‘Fun Home’ star answers ‘de-butching’ charge
The Tony Award-winning “Fun Home” was a breakthrough moment for telling LGBT stories on the Broadway stage. But the national tour of the musical — which opens at ASU Gammage in Tempe on Tuesday, Sept. 5 — has become the latest skirmish in the theater world’s war over representation.
Kate Shindle, a straight woman and former Miss America, was cast in the role of Alison Bechdel, the acclaimed cartoonist whose graphic memoir inspired the musical. Noting costume changes, a 19year-old blogger writing as “sinister woman” took umbrage, saying producers were “de-butching” the character, possibly at Shindle’s behest:
“Now, she is being portrayed as a woman who grew up, accepted she wanted short hair, but maintained all other aspects of enforced femininity. … (But) maybe it wasn’t Kate Shindle’s fault at all. Maybe it was a result of the ever-present need to make the show more palatable to an overwhelmingly straight public.”
In today’s “call-out culture,” this charge immediately got picked up by theater sites, prompting playwright Lisa Kron, who helped adapt Bechdel’s book, to write an open letter denying the costume changes were designed to tone down the character’s butch identity.
Shindle — a longtime advocate for LGBT rights who also serves as president of Actors’ Equity Association, the national theater union — couldn’t help but take the controversy a bit personally.
“I think the writer of that piece drew some conclusions about me based on what may have been her perceptions about Miss America and thought that perhaps I had encouraged them to un-butch the costume a bit. Which to me is just preposterous,” Shindle said in a recent interview.
“What sentient person signs on to play Alison Bechdel and then goes, ‘Oh, but you know what, I just think the character should be a little more feminine’?”
For the record, both Shindle and Kron say the costume changes were necessary because of Shindle’s body type.
“When we got into tech rehearsals, I was wearing the same T-shirt that Beth Malone wore on Broadway,” Shindle said. “And although nobody came to me and said, ‘Wow, that looks awful on you,’ judging by the alacrity with which costume pieces started showing up in my dressing room, I thought maybe it just wasn’t the right thing for my particular physique.
“Even when I was sort of a scrawny girl in my 20s, I still have always been built like a swimmer, so that ringer tee is just not the most flattering look on me. I wish I could have worn that costume — it’s so iconic — but they just didn’t think it was the right fit.”
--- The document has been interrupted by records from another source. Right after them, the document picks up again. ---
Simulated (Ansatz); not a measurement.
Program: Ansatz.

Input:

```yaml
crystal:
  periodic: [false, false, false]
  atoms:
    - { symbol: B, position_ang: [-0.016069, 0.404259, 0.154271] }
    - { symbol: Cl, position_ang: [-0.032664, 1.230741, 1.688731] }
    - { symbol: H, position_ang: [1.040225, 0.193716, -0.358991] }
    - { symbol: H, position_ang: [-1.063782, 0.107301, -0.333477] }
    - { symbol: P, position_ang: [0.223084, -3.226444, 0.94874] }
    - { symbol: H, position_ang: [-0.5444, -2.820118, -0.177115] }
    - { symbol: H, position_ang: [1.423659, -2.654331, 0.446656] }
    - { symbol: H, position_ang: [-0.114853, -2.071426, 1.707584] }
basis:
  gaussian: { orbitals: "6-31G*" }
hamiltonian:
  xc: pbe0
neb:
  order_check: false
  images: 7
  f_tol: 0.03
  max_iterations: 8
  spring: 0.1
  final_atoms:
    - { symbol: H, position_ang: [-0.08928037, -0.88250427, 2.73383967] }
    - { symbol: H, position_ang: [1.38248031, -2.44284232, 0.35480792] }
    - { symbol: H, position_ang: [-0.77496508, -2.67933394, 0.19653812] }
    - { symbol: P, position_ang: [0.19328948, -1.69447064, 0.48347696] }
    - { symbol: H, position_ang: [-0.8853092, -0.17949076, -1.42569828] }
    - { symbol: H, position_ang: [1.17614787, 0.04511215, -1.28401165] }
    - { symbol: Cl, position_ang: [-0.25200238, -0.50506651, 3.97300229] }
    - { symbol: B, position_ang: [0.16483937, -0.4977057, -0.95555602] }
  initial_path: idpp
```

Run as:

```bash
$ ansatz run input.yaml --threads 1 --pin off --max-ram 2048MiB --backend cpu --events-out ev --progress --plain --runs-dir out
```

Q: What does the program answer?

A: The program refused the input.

Nonetheless, Shindle believes the debate over representation is healthy, especially in her role with Actors’ Equity.
“This is one of the most important conversations going on across the industry right now,” she said. “It’s interesting to me how much this has evolved in 10 years, to the point where our members don’t want to see white women playing Evita in the same way that was acceptable 10 years ago. And maybe 10 years from now we will be in a situation where I would be advised against auditioning for ‘Fun Home.’
“I am of two minds. I think that we have to be very careful with the notion that you should only play the thing you are, because that has caused a lot of challenges for traditionally underrepresented communities in the past. … At the same time, I believe that actors should do a gut check before they go in to audition for a role and ask themselves if they feel that there’s enough of their personal experience for them to legitimately feel like they should be playing those roles. Because you know what? There are some times that those of us with a lot of opportunities need to just clear the decks and let people that have historically had fewer opportunities get a chance.”